Australia released its long-term blueprint to save the Great Barrier Reef yesterday, with Australian Prime Minister Tony Abbott saying protecting the World Heritage site was a priority.
The 35-year plan for the major tourist attraction off the Queensland coast includes a complete and permanent ban on the dumping of capital dredge material in the area and sets targets to improve water quality and marine life populations.
The plan would “secure Australia’s majestic Great Barrier Reef as a place of outstanding universal value on the World Heritage List,” Abbott said.
The UN Educational, Scientific and Cultural Organization has threatened to put the reef on its danger list due to threats from dredging, climate change, farm run-off and the destructive crown-of-thorns starfish.
However, Abbott said the reef was a priority for his conservative government, adding that the Reef 2050 Long Term Sustainability Plan addressed all of the international community’s concerns.
“At the highest level this is a subject where Australia is telling our international partners ... that we are utterly committed as an entire nation to the protection of the Great Barrier Reef,” Abbott told reporters in Queensland.

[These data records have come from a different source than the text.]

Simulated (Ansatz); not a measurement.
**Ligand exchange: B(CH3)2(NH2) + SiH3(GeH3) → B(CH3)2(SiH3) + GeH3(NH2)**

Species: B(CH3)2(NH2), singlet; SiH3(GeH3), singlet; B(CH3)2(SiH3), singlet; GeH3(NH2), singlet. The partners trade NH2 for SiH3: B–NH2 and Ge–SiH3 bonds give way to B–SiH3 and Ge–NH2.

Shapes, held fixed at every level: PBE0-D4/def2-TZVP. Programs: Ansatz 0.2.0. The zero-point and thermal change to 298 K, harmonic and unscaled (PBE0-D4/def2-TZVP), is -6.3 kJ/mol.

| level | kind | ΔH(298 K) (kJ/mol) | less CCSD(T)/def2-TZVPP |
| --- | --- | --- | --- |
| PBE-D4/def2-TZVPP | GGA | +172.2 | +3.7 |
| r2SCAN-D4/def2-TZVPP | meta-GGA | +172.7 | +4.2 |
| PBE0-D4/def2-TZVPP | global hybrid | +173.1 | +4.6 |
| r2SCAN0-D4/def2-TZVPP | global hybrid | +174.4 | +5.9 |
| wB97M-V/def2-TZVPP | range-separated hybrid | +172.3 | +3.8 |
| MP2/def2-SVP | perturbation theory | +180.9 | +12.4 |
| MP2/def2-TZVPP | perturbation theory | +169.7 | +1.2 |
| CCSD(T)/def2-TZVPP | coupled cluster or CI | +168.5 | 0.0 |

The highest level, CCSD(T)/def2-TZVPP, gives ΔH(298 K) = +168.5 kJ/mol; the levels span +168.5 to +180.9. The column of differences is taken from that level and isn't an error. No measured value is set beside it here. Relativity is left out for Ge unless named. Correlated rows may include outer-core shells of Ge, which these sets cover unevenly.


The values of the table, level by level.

The Great Barrier Reef, which stretches over 2,300km is a maze of about 3,000 coral reefs and 1,050 islands along the northeast coast of Australia teeming with marine life.
Australian Minister for the Environment Greg Hunt said the plan was designed to ensure that for each successive decade between now and 2050, the quality and universal values of the reef improved.
“The heart of this plan and program is about better water quality with hard targets, including a 50 percent reduction in nitrogen by 2018 and an 80 percent reduction in nitrogen by 2025,” Hunt said.
Pesticide loads in priority areas must drop by at least 60 percent by 2018 while populations of turtles, dolphins and dugongs must be either stable or increasing by 2020.
Queensland Minister for the Environment Steven Miles said that the plan addressed the biggest medium-term threat to the reef, which is that of sediment, nutrients and pesticides run-off, and also committed the state to limiting port expansion to four sites.
“I believe that with it we will be able to convince the World Heritage committee that not only should they not list the reef as in danger, but that we will keep the reef from actually being in danger,” he said.